Effective Campaign Attribution is Key to Justifying Marketing Optimism
Marketing optimism may be on the up according to the latest Bellwether report, but unless companies...
Marketing optimism may be on the up according to the latest Bellwether report, but unless companies can evaluate marketing effectiveness and demonstrate return on investment, that optimism may be short lived.
With budgets increasing for the first time in years, marketers can begin to exploit omni-channel marketing opportunities and attain new levels of customer insight. However, there is no return to the blank cheques of the past: digital is still highly compelling but justifying spend and demonstrating value for money is now, quite rightly, top of the agenda. It is essential therefore that organisations move beyond current, somewhat blunt, models for measuring attribution and achieve accurate and credible insight into performance.
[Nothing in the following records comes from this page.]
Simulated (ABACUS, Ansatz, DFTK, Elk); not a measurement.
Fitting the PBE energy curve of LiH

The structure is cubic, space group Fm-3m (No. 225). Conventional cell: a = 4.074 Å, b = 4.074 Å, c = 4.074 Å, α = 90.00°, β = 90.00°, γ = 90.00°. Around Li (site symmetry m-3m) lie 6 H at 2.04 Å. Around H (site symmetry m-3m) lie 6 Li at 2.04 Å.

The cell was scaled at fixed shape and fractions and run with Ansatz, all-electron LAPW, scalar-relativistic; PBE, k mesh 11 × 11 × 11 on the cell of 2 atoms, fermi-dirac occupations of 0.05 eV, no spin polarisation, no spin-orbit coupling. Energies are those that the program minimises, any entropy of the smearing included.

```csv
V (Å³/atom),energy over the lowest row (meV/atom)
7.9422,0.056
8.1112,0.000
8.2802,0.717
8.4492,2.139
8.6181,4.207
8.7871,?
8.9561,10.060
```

Critically, it is time to admit that attributing the full value of the marketing investment to the last or “converting” click is fundamentally flawed. By ignoring all previous activities which have contributed to the eventual sale, this approach is inaccurate, untrustworthy and often results in investment in key activities being reduced or cut.
‘Last click’ misses essential elements of the consumer journey. With even the fastest moving products, there are usually at least a few stages in the buying cycle from initial awareness through to eventual purchase. ‘Show rooming’ is a prime example – with customers increasingly comparing prices and reviews on a mobile device whilst in store and about to make a purchase. Indeed, according to the latest US figures from Pew Research Centre, 25% of mobile users look up prices online and 24% look up product reviews whilst in store.
It is therefore essential to build a complete and detailed view of the way in which customers interact with the organisation, including digital media and messages and potentially at least one social media, to understand the role each element plays within the buying cycle. This can only be achieved with individual-level data from the online channels, including websites, mobile apps and social media.
Without this insight, marketers simply cannot accurately or confidently answer the critical questions that will determine effective investment and ongoing strategy. For example, are specific PCC terms designed to improve customer acquisition driving new visitors to the site or simply delivering brand aware users who would visit anyway at much lower cost? Will an increased investment in those paid search terms that drive 10% of site traffic, at the expense of display advertising, impact overall results? Are affiliate payments based on their true impact on the business or not fairly rewarding those that deliver new prospects because the conversion rate of the visitors they drive is low based on last click analysis?
Building the Model
To build a full customer journey attribution model requires not just the current interaction between customer and brand online, but previous interactions as well. This data, combined with inherent business knowledge, enables a company to build a picture of each phase of the buying cycle and the relative role and importance of each interaction. In addition, it empowers organisations with long and complex sales cycles to understand and replicate the most effective and efficient funnels in the future.
With an understanding of the timing and shape of the customer lifecycle, an organisation can decide how far back to look to understand the influence of activities on the eventual sales – a key decision in the development of the attribution model. For example, an insurance company might decide that customer interactions within the previous eight months should be included in their attribution model, whereas an online health food store might only look at the last two.
Another factor to consider is the proportion of influence, or percentage of the sale value, or even lifetime customer value, that should be allocated to each interaction, from first click to last. Some organisations will decide to allocate the influence evenly across all touches, particularly if sales cycles are short or to simplify the initial process of understanding attribution. Others will opt to give a higher weighting to touches in the second half of the sales cycle since they are closer to the converting event; or vary weightings of different visits based on the number of pages seen during each, or in more sophisticated models, the types of pages viewed during each visit.
Building an accurate attribution model is not a one-off; it is a long-term, iterative process. But it must increasingly become a fundamental component of the marketing function; a strong attribution model is now essential to evaluate market effectiveness and ascertain the direction of ongoing spend. With individual-level online data, the marketing team can confidently justify spending decisions based on the proven value of each marketing activity and optimise investment across the digital channels.
Furthermore, attribution data has a role to play in the broader marketing strategy: it can be combined with existing customer intelligence data to build a single customer view, enabling accurate profiling that significantly improves segmentation and targeting. In addition, by segmenting customers according to criteria such as profitability and lifetime customer value, it is possible to measure differences in customer journey and attribution models by customer value to ascertain whether certain activities build more or fewer profitable customers.
This accurate campaign attribution information offers the potential to transform the way digital marketing is conducted. Incorporating individual-level campaign attribution information into decision making will optimise marketing activity and investment and truly justify marketing optimism.